André Deloro was born in Cairo in 1933 and immigrated to France in 1950. He studied at the École Polytechnique and the École Nationale des Ponts et Chaussées (ParisTech) and become a world-class engineer. His first major project was the design and construction of an international port for export of liquefied natural gas in Algeria. The project that won him international recognition in his profession was creating a mega-hotel and business complex on the shifting sands of Saudi Arabia using engineering techniques that he developed. “My brother had an amazing intellectual capacity which he used, to fund major projects linked to Israel and his Jewish identity,” said his brother, Albert Deloro.

Prof. Zajfman described André as a builder who put great trust in people to help carry out his vision, and enabled cooperation between others. This was especially apparent, the President noted, when he found himself sharing a plane to Paris to see Mr. Deloro in 2012 along with the presidents of two Israeli universities: Prof. Peretz Lavie of the Technion, and Prof. Rivka Carmi of Ben-Gurion University. The three presidents presented André with the Weizmann Award in Science and the Humanities in May of that year, several months before his passing.
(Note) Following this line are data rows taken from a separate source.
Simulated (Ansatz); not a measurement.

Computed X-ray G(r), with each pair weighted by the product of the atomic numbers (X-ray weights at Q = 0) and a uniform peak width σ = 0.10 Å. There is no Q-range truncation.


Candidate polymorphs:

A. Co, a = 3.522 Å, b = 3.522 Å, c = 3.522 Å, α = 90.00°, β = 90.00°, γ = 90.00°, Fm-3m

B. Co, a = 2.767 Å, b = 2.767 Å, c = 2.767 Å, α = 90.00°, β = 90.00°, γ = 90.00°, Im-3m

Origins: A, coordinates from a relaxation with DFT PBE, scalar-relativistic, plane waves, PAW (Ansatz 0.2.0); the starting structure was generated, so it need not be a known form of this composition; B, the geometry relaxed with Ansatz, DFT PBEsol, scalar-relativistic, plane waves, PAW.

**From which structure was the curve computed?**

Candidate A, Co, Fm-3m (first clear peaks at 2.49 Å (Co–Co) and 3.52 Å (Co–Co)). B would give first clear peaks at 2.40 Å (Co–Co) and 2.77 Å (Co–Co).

Prof. Zajfman recalls that Deloro had asked him for the Institute’s help in fulfilling his dreams for Israel in education, science, and security. “André told me that the Weizmann Institute has the tools to help Israel in all three of these areas: spaceHe said, ‘I want you to do this for me.’” Plans for the André Deloro Institute for Space and Optics Research and the André Deloro Research School of Physical Science were finalized after Deloro's death.

The Deloro Institute, said Prof. Oded Aharonson of the Department of Earth and Planetary Science, will enable the blossoming of the space and optics field in Israel. The Deloro Institute will combine 20 interdisciplinary groups dedicated to the study of light and the inner realm of matter and to exploring the universe in new ways, including participating in the planned Israeli ULTRASAT satellite, which will look outwards into space from Earth’s orbit to explore the ultraviolet spectrum and search for information on the supernova explosions that reveal secrets of the early universe and of how stars are born and die.

The André Deloro Research School of Physical Science is the final pillar of the five research schools built as a framework to provide a competitive edge for students at the Feinberg Graduate School at the Weizmann Institute. It creates a generous endowment that provides consistent support for graduate students in the physical sciences. This includes grants to students for personal research, books, computers, travel; and greater exposure to world leaders in their fields.

At the dinner celebrating Deloro’s legacy, Rebecca Boukhris, director of the Adelis Foundation, gave a sense of his remarkable vision and showed a film prepared by the Foundation that revealed his lifelong dedication to Israel.